You like Arial font?
Anyway.
This project is a rebuild of the 2008 game titled above.
It was chosen because it's a really good game, and because I won't have to draw any art.
You can play the current public build→here. (Beware sound)
Be wary of these issues, though.
The controls are listed below the game window, but I don't have button prompts in the UI yet, so it may still be confusing. I'm working on fixing that.
Uh, just press Z and X a bunch and you'll do things.
You can also play with a PS4/5 remote.
Other gamepads are not guaranteed to work yet, but you sure can try.
Oh, I should mention.
This project is not necessarily for the public. One of the key objectives here is just to demonstrate my skill, the rest are, you know, private fun with private people.
- Online play using socket.io
- Fixing the "player 2 can't play locally" issue I introduced on purpose
- User-accounts database, and other tables
- UI-code refactor, and then a user login widget
Nearly any arrangement of terrain is representable. Each tile examines its neighbors during construction and figures out for itself which sprites it needs to blend in with its surroundings.
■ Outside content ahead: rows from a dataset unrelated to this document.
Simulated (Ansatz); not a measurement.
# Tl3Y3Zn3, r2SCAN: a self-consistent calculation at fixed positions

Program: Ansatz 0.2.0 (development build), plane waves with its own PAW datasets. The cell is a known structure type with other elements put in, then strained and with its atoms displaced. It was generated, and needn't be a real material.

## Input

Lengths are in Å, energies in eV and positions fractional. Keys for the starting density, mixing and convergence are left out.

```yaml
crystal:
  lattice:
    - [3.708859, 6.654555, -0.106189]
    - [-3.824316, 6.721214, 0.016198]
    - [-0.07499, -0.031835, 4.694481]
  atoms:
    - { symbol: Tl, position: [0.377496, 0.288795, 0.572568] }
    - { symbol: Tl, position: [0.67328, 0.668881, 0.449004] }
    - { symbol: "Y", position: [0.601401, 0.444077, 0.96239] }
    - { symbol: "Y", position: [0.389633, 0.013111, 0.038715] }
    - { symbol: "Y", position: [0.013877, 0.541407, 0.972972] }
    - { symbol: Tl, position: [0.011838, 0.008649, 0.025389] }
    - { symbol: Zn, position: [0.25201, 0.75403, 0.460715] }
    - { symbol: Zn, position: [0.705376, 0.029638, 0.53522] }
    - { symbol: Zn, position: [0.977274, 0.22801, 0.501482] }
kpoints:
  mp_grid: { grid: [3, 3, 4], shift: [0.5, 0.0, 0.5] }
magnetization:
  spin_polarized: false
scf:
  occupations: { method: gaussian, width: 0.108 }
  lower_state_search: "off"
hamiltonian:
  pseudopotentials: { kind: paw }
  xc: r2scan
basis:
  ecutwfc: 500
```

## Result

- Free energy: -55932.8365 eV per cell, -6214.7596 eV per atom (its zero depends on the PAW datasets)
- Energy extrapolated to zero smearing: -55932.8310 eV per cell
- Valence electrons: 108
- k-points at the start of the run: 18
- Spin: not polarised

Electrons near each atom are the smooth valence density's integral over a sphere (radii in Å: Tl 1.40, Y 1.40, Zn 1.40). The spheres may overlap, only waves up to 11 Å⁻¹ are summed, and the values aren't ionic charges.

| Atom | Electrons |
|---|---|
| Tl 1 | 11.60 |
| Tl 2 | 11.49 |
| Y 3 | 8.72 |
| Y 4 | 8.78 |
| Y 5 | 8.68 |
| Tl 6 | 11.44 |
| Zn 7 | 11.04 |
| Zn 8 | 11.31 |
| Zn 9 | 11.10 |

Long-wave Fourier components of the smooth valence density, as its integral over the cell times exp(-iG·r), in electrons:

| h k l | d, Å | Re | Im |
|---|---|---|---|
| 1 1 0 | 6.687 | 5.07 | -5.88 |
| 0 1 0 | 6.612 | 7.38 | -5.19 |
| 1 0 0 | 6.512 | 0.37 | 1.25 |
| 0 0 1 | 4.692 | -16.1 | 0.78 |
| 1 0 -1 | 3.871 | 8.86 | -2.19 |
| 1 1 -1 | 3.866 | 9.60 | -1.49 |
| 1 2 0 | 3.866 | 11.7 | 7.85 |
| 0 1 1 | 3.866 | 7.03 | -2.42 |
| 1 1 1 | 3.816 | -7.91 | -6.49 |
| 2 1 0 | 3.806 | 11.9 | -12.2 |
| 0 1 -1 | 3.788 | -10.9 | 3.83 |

I wrote a python script that is definitely outdated now but at one time converted a bunch of terrain metadata I had to generated Typescript code. Saved me a lot of work.
Every terrain type (and troop type) has its metadata hooked up to the UI panels to answer your burning questions about wheat fields and rock in ocean.
You can open the detailed panel with right-trigger or Shift.
The UI code is awful, by the way, don't look at it.
Troops travel the path you tell them to when moving. And so, when you draw a path that's too long or too rugged for your poor little bike to handle, the path is recalculated to always be valid, preferring the old path as much as possible.
The search algorithm that does this, I factored-out a bunch of the boilerplate code to make it easier for my brain to understand. Now each map-crawling algorithm can focus near-exclusively on the map itself.
Troops can attack other troops, and the whole process is animated, too. The UI even estimates your damage and risk, and lets you see where your distance attackers can actually reach.
The troop-command system is already lined up for online play as well. I just haven't gotten around to the server-side yet.
The command-menu system triggers different selectable options depending on what unit you're commanding and where you're moving them to.
You can also load troops into other troops into other troops recursively. Isn't that fun.
Explode!
Changes to the board are made via a delayed, event-scheduling system. This missile launch here actually schedules several, the final one being the one that actually deals the damage.
For now, anyway. Main limitation is art.
Also, too many players makes for a slooow game.
Each splash screen is dynamically color-adjusted to the team it's representing, which is not something I do for the troops spritesheet. I actually wrote a python script to extract color palettes from png's to make building this feature easier, so perhaps one day.
Some units, like the Submarine, can hide their presence and ambush enemies who attempt to travel over them. Each player on their turn can only see the information known to them.
The commands you issue to each troop are internally a series of small, discrete actions, which return to the next in line whether they were successful or not. This is how they're made interruptible.
Battles can be held with limited-information, too, where hidden troops are much more common and troops which can reveal enemy hiding places are suddenly not unimportant.
Also, I wrote my own Timer class which handles the tweening of objects, like this flare animation. One of my favorite tools.
A full-picture view of the battlefield accessible at any time. It also shows you where the camera's view is and will auto-move said camera with directional inputs or to wherever you mouse click.
Maps can be pretty big because the game makes use of texture caching to skip redundant work on its 2800+ tiles. Or more than that, maybe. Larger than 70x40 makes the minimap in-aesthetic.
Currently dev-only, but it's mostly just missing UI. And a place to store the data. And the ability to resize the map during runtime. And uh... well, it helps me out.
This is actually accessible in the middle of any battle if in a dev build, and in no battles whatsoever when in a public build. I'm all about dev tyranny. I can't wait to program in my own cheat codes.
- Online-players desync. I do not yet have a backend system for saving the player-action history, so if a player closes the browser, they have essentially removed themselves from the match. The game currently does not recognize this, so on their next turn the game will wait for a non-existing player indefinitely.
- Camera, zoom level 2 gets stuck because the wait-for-camera system is waiting indefinitely for the camera to move into position, even though it has, and never begins the next board event. You can work around this by simply pressing the zoom button again.
- Finicky mouse controls. Sometimes you double, triple, quadruple click, sometimes it gets stuck in mouse-down state. These are usually navigable by clicking around in different places to reset the behavior system, but it's pretty annoying, yeah.